Two weeks ago, I traveled to Toronto’s far north for a lunch
presentation (recorded on video as part of the excellent IP Osgoode Speaker Series) from the Honourable Mr. Justice
Marshall Rothstein of Canada’s Supreme Court. Justice Rothstein was the author of
the dissent in the recent 5-4 SCC fair dealing decision that went against the
interests of writers and publishers, and is right now being broadly
misinterpreted by shortsighted educational administrations keen on saving
money.
Justice Rothstein was wise, charming and occasionally
hilarious in his presentation. “Everyone at the Supreme Court thinks they’re an
expert on copyright,” he quipped. On the topic of whether or not broad
unlicensed classroom copying has suddenly been legitimized by the SCC, he referred to his dissenting opinion in the Access Copyright case,
“private study couldn't mean hundreds of thousands of copies made across a province as part of an organized program of
instruction.”
Last week, I attended a two-day conference in Toronto
examining recent changes to Canadian copyright law (including the SCC decision
above). The meetings took place in the steel and glass canyons downtown, were
filled to capacity with lawyers (and the occasional association executive), and
provided little assurance that the quest for a truly fair copyright regime for
the digital age is anywhere near over.
The one certainty delivered at the conference is that
everything about copyright is even more uncertain than it was before the
passing of Bill C-11, Canada’s Copyright Modernization Act. Key terms have been
left undefined, key meanings unclarified. It looks like Canada is headed into a
sustained period of legal wrangling over these terms and meanings – a period
that will further confuse the already confused, and cost absurd amounts of time
and money.
And speaking of money, I came away from that conference with
two key learnings about Canada’s freecult – those academic theorists railing
against copyright and the “legacy” rightsholders who insist on protecting it.

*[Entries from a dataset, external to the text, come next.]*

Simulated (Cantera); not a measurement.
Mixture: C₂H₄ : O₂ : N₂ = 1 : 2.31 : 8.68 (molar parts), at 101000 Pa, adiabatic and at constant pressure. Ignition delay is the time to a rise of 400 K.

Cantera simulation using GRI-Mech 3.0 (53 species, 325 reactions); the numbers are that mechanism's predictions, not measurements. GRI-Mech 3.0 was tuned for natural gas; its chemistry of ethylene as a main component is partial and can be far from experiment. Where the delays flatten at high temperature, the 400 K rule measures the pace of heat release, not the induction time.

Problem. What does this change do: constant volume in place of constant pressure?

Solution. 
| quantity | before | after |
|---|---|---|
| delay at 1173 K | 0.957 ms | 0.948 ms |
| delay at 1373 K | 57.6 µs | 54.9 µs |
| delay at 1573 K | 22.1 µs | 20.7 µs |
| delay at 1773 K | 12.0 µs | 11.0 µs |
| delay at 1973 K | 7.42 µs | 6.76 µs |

Firstly, they haven’t a clue about the real economy they are trying to disrupt,
and secondly, when they say “it’s not about the money,” everyone should fly to
Vegas immediately and place a very large bet on “it’s about the money.”
Ariel Katz, a law professor at U of T most famous (to me)
for his offensive tweets, drew a lot of shaking heads when he questioned
whether or not the Canadian publishing sector would even notice a loss of
collective licensing revenue (calculated loosely (very loosely) at about $40
million per year). Admitting that he’d not actually done any real research on
the question, Katz declared he’d taken a quick look at some earning statements
of large publishers and wasn’t convinced $40 million would be missed. That’s
right, to Canada’s freecult - all safely and comfortably tenured professors - $40
million is a trifle that no one in writing and publishing should worry our little
heads over.
Michael Geist, on the other hand, may have inadvertently
drawn back the freecult curtain with his unexpected admission that educational
administrations may not quite be the "freedom" fighters the freecult would like
them to be. In the middle of a predictable panel conversation about how
copyright disrupts educational access and the freedom of students to learn, I wondered
aloud if educational fair dealing is all about access and freedom, and not
really about money, why is there so much focus on how much collective licensing
costs (that insignificant $40 million again). Geist allowed that while students
and professors may focus on access, it is possible educational administrations do
consider the money to be an important factor. He then said something I found
startling.
Geist mused that educational administrations might be more
likely to sign collective licences if they were priced lower. Not at $20 per
student, is how he put it, but perhaps at $5 to $10 per student.
Strange... the new fair dealing policies being drawn up for
K-12 schools, colleges and universities around Canada are meant to be in place
of licensing, aren’t they? And they seem meant to declare that schools can now
depend on the law to excuse them from any price for those formally licensed
uses, don't they? That’s certainly the non-binding legal opinion Professor Geist has been
offering through his blog for months now, unless I've been reading him incorrectly.
Why would any school sign any licence at any price if the
law told them they didn’t have to? I mean
I know they still need to sign licences, I’m betting Justice Rothstein of the
Supreme Court of Canada thinks they still need licences, but a freecult leader
also admits the likelihood of licences while continuing to suggest they are unnecessary? How is that possible?
I think the answer is obvious. The freecult, with their
superficial grasp of cultural economics, and their loose analysis of actual
law, doesn’t have any idea what their advice will do for education. One
wonders, as well, if they care.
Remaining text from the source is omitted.